I have finally finished scanning and cleaning up all my slides and have archived them as tifs.
Have started to experiment with slideshows and find that if I make them in 4x3 then I get a full but stretched image onscreen.
If I make them in 16x9 then the aspect is right, but have the dreaded black bits at the sides.
The solution would seem to be to to make in 4x3 but to compress the pics horizontally so that when played on 16x9 display will get a correct display.
Anyone know of a practical way of compressing the pics, as I have done this in the past for my daughters digital picture frame and it was very slow going, or indeed a better way of acheiving a correct aspect on 16x9.
BobA
If I make them in 16x9 then the aspect is right, but have the dreaded black bits at the sides.

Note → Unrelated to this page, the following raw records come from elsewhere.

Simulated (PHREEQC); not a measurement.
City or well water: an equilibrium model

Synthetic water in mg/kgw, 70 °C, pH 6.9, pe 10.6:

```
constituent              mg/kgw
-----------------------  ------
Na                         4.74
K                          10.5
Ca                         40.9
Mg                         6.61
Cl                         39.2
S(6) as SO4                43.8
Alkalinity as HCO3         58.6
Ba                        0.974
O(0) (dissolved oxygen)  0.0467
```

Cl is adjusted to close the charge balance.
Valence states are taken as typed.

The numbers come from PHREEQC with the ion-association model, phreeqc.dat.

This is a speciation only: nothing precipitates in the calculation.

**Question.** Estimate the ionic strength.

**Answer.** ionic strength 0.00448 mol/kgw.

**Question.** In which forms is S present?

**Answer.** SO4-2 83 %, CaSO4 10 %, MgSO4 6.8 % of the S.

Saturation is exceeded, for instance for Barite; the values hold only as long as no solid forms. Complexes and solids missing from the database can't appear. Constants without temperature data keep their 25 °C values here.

Bob, I don't see how the AR can be right if you are finishing up with black at the sides? Can you outline your method please?
Proshow gold, pick 16x9 and get black bars or 4x3 and get stretching.
This is when played on Panasonic plasma which has good control over aspects.
If I make in 4x3 then I can choose 4x3 on the plasma, I get the same results as using 16x9. I think it has something to do with pixel shape ie square for 4x3 and oblong for 16x9.
BobA
Claire I can see why you couldn't understand.
I repeated the process and this time it came out right. I suspect I might have chosen 16x9 after importing the slides and this time I opened new show with 16x9. Very pleased with the ease of use of Proshow.
BobA
Claire I can see why you couldn't understand.I repeated the process and this time it came out right. I suspect I might have chosen 16x9 after importing the slides and this time I opened new show with 16x9. Very pleased with the ease of use of Proshow.
BobA
Ah! Glad you fixed it, I only ever use 16:9 projects so I guess that must be why I never experienced that problem.
Yes, Proshow is indeed very easy to use:)
Hi Bob,
I see you've solved your current problem but for future reference, the pixels are not square in either 4:3 or 16:9.
They are 1.067:1 and 1.422:1 respectively.
The key thing to remember for a true representation is to resize all your slides to 768x576 for 4:3 output or 1024x576 for 16:9 output. So depending on your source aspect ratio, you might have to do some cropping.
(If you want to be very picky, even that process is not exact because (SD) TV screens actually display 704 wide not 720 so you need to correct for this by multiplying the figures above by 720/704. It's normal therefore to use 788x576 and 1048x576 if you want your circles to remain true.)
Regards.
I went through all that when I was setting up my daughters digital picture frame, but Proshow seems to sort it all out for you . You just pick 16x9 or 4x3 and zoom into the part of the picture you want.